Pyramid Schemes



A pyramid scheme is a type of securities fraud where a company will recruit “investors” who buy into the company for a certain amount of money. These investors then recruit other investors who pay them for the investment. A portion of this investment is then payed back to the company founders. This process then continues to third and fourth and eventually fifth level investors until, ultimately, there is no more money to be made. The founders typically make the most money and first generation investors make the second largest amount from the investment. Eventually, lower level investors do not even break even, and below that, investors lose significant amounts of money. A pyramid scheme is never an acceptable investment.

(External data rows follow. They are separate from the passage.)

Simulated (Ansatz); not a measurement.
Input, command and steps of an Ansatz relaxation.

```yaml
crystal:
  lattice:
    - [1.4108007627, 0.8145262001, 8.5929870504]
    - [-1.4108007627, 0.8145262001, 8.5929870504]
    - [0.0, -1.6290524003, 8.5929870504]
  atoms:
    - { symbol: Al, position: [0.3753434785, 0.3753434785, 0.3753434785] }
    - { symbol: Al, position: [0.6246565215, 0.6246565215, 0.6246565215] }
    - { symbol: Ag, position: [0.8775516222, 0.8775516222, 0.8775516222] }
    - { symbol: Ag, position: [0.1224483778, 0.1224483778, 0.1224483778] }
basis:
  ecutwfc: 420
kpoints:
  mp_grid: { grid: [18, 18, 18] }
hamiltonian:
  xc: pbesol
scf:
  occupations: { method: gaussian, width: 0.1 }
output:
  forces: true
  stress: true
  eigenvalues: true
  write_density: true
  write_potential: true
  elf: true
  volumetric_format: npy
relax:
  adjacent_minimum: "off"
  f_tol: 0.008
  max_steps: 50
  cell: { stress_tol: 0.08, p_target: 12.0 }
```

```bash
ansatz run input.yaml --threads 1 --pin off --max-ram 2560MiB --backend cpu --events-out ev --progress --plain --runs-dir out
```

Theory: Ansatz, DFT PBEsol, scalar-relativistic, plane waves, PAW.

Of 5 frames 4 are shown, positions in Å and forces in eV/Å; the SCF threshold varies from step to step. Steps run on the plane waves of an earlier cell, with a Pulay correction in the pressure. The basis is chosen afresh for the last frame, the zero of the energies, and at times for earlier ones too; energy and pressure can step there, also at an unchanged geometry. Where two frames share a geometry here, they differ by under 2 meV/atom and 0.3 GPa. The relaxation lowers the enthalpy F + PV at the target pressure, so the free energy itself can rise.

Often times, pyramid schemes are sold as multi-level marketing businesses. While multi-level marketing business are not usually suitable investments, they are not illegal. In a multi-level marketing business, the company actually has a product that it sells to the public. The “investor” collects a commission on the products that he or she sells, and that commission may be shared with a long line of previous “investors” to the point where the return on effort is miniscule, but the “investor” is not asked to pay to join the company, and the return involved is the return on the sale of a product, not a return on investment.

There is no legitimate reason for an investment advisor to recommend an investment in a pyramid scheme. Recommending involvement in a pyramid scheme would likely involve a number of other types of misconduct which may include: fraud, misrepresentation and unsuitability. Prompt legal action must be taken to minimize the damage and to obtain a recovery.